Born in 1971, designer Luciano Giubbilei wasn’t even 30 years old when he began to create a modern, sharp-edged garden on an awkwardly shaped property in The Boltons, an exclusive enclave of Victorian townhouses near Kensington Palace.

Giubbilei envisioned the garden–with its formal structure, precisely clipped trees and shrubs, and utter absence of a color other than green–as just another room. “I’m really just an interior designer, outdoors,” he says.

Fifteen years after its completion, the garden’s design looks as modern and as singular as when it was completed:

Photographs courtesy of  Luciano Giubbilei.

Above: This is not a low-maintenance garden. Yew cubes that stand at attention along the length of the garden are kept precisely clipped. Similarly manicured lines of trees delineate separate “rooms” and create privacy.

Above: Photograph by Andrew Twort.

Texture and scale are two primary considerations in a garden where color is not part of the palette. The shapes of pleached hornbeam and rows of squared lime play off each other. A generous budget enabled Giubbilei to plant mature specimens–many hand-picked from specialty growers in the Belgium and the Netherlands–to create instant impact in the garden.

Above: “Originally an awkward and angular site, the garden was carefully carved into a series of different entertaining and green spaces,” says Giubbilei.
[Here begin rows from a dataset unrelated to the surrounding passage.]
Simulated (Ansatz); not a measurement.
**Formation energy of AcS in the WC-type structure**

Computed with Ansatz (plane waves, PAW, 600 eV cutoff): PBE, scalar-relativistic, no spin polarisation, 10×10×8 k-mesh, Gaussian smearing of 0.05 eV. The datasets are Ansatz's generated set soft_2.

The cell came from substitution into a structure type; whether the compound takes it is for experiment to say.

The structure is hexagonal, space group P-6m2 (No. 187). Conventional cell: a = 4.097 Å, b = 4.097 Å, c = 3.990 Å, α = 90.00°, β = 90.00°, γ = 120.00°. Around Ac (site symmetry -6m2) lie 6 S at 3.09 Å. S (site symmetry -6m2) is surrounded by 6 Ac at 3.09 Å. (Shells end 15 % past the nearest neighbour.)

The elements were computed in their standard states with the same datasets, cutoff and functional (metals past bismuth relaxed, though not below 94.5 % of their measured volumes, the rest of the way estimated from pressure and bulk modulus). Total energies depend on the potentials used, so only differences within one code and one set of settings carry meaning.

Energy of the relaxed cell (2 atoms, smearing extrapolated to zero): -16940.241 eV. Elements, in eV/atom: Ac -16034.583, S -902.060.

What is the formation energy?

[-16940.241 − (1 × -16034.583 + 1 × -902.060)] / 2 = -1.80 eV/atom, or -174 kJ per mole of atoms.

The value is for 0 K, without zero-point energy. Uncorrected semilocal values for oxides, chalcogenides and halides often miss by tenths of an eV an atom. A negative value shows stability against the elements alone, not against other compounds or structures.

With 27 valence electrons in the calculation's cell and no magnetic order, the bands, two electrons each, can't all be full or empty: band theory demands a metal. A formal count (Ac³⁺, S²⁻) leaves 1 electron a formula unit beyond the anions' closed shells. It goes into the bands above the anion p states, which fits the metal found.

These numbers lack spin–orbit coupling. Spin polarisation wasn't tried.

Above: Wide steps of Portland stone (a porous limestone common in London) connect the garden to a sunken terrace laid in a stacked bond pattern.

Above: The precise geometry of the plantings and the sharp right angles of paths mask the fact that the lot is irregularly shaped and create an optical illusion that the garden is a perfectly proportioned rectangle.

Above: A limestone gravel path runs alongside evergreen shrubs that lend year-round structure and interest to the garden.